There are still those disbelievers who think LSU’s 2019 national championship was a fluke, built on “what ifs” like “What if Alabama quarterback Tua Tagovailoa had been completely healthy when he played LSU?”
Well, what if LSU linebacker Devin White hadn’t been suspended by the SEC for the first half of the 2018 game vs. Alabama because of a bogus targeting penalty the previous game?
Championship programs are constructed to withstand “what ifs?” When a coach says, “Next man up,” there doesn’t need to be a gnashing of teeth.
That’s where LSU is right now – on the verge of being elite.
Tigers’ fourth-year head coach Ed Orgeron has developed depth at almost every position on the field. He’s found an offensive philosophy he likes that fits LSU’s marvelous NFL skill level. He’s instilling an attitude that his team is good enough to overcome anything – injuries, hostile road environments, questionable officiating.
The pieces are in place for LSU football to be a national contender for as long as Orgeron maintains his focus, maniacal work energy, his passion and his thirst for improving his program from year-to-year.

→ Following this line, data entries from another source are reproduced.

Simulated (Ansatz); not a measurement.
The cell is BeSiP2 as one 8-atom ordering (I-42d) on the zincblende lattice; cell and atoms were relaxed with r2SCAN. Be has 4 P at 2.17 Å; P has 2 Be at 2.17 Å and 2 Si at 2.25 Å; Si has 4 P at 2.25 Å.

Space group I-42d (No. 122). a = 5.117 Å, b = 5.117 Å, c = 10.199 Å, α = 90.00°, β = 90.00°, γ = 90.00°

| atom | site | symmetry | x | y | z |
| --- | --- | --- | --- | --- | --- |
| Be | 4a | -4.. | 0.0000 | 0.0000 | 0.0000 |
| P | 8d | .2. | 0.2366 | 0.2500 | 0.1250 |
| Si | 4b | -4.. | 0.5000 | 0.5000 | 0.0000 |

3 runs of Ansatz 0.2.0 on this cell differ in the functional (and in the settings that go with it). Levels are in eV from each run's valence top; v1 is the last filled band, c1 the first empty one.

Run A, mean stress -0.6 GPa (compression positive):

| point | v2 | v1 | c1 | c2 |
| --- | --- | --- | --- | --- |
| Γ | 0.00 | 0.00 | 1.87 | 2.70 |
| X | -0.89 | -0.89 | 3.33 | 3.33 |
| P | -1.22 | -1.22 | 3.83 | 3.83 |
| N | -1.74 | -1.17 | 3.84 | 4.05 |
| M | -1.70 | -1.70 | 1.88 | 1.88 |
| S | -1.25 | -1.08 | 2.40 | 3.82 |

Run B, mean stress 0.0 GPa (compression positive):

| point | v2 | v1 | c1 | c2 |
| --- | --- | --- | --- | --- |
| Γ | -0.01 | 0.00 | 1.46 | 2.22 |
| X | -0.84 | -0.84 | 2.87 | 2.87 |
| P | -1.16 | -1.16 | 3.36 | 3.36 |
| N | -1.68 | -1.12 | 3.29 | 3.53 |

The challenge for Orgeron is balancing a fine line of consistently repeating things that make a winning program while adding fresh elements to prevent veteran players from tuning out his messages.
When a team has seniors and juniors who are all in with their head coach and staff and who are willing to lead and mentor the younger players, then you have a unified, unselfish program focused on doing the repetitive things required to win.
Alabama has done it, as has Clemson.
So why can’t LSU, who averaged 44 points per game in wins over those two powerhouses last season, do the same?